Monday, 15 June 2015

Painting blue skies blue

Model railway backdrops can really be as simple or as elaborate as you like. But even when painting a blue sky blue, the secret is to get the simple things right to avoid making your blue sky backdrop look fake. Making a quick trip to my local Bunnings store, I discovered this neat little 75 mm disposable paint roller kit for only $2.26 that even came with its own paint tray.

I bought this awesome disposable paint roller kit for just $2.26 at my local Bunnings store.

I then set to work mixing the paint in the plastic roller tray. I mixed about 85% Jo Sonjas brand sky blue artists paint I already had in my possession, with about 15% Crafty Colour blue mist, which is an acrylic paint tube I bought in the craft section at Bunnings and is by far a lighter shade of blue. Next, I added a toothpick sized scoop of black and white acrylic to the mixture to give it that almost unnoticeable element of a hot, dusty, inland New South Wales summer sky. My removable backdrop made it a breeze to paint. I simply slid it out, lay it across the layout base and rolled a coat along its length, the book-end sections of the backdrop and the support beam for the lighting and perspex lid that runs across the top of my layout. All that was left for me to do was use a No. 12 artists brush to hand paint the areas where the roller couldn't reach. Even along the edge of the timber strips that hold my backdrop in place, this didn't prove too hard at all.

After the bath towel incident, I was very careful not to get blue paint on my wife's hairdryer.

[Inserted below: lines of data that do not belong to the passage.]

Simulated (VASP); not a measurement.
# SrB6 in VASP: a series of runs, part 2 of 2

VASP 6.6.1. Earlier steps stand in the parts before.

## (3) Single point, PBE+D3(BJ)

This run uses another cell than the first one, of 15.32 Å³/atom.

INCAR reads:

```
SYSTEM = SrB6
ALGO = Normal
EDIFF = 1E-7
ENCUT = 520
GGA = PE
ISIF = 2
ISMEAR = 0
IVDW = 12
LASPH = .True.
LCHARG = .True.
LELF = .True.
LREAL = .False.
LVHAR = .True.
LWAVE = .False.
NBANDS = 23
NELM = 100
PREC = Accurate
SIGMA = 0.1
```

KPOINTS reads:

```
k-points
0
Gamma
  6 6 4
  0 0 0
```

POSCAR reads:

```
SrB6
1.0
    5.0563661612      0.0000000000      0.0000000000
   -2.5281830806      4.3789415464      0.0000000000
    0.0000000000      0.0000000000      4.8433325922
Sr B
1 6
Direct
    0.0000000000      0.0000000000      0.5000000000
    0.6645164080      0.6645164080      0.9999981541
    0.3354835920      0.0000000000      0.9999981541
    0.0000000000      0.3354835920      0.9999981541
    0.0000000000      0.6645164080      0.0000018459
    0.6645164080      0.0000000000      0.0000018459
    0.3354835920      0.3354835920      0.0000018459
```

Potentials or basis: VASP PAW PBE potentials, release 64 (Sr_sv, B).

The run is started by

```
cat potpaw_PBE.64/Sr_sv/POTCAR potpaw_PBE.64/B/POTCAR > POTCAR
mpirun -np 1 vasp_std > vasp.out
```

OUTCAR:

I then found another way to get my wife involved in the construction of my model railway, (who can forget the bath towel incident when I was staining the layout frame?). Using her hair dryer, I placed it on medium heat and spent 2 to 5 minutes blowing it back and forth over everything I'd just painted. It saved waiting a couple of hours before applying the next coat. The time it took me to mix, apply and blow dry 5 coats of sky blue background, was less than the game of Australian Rules Football that was playing on my TV while I worked. Even allowing for a few cups of tea and regular checks of the footy score, it was an easy afternoon project.

The finished backdrop took me about as long to paint as the footy game I was also watching on TV.

It's amazing what a plain blue backdrop can do to change a layout's appearance. Once the backdrop was slid into place and I stood back to admire my afternoon's work, I could start visualizing the scenery in my head. I also love the fact that there is no shine or even one single brush stroke or roller mark on my backdrop. But I guess the real test for any layout comes when you place a model in front of the backdrop.

I think a good backdrop should never distract the viewer from the models you're wanting to showcase.

Taking out the same NPRY cement hopper I had photographed back when I was drawing up the plans for Philden, I placed it on a strip of flex-track and shot the above photo without the use of any extra lighting. Ignoring the plain plywood layout base and un-ballasted track, I can almost see the same hot summer sky I've photographed when visiting places like Moree, or Coonabarabran in the north-west of New South Wales. Next up, I need to add a low strip of distant mountains giving off their blue-eucalyptus haze in the middle of an Aussie summer. But as usual, that is a story for another day.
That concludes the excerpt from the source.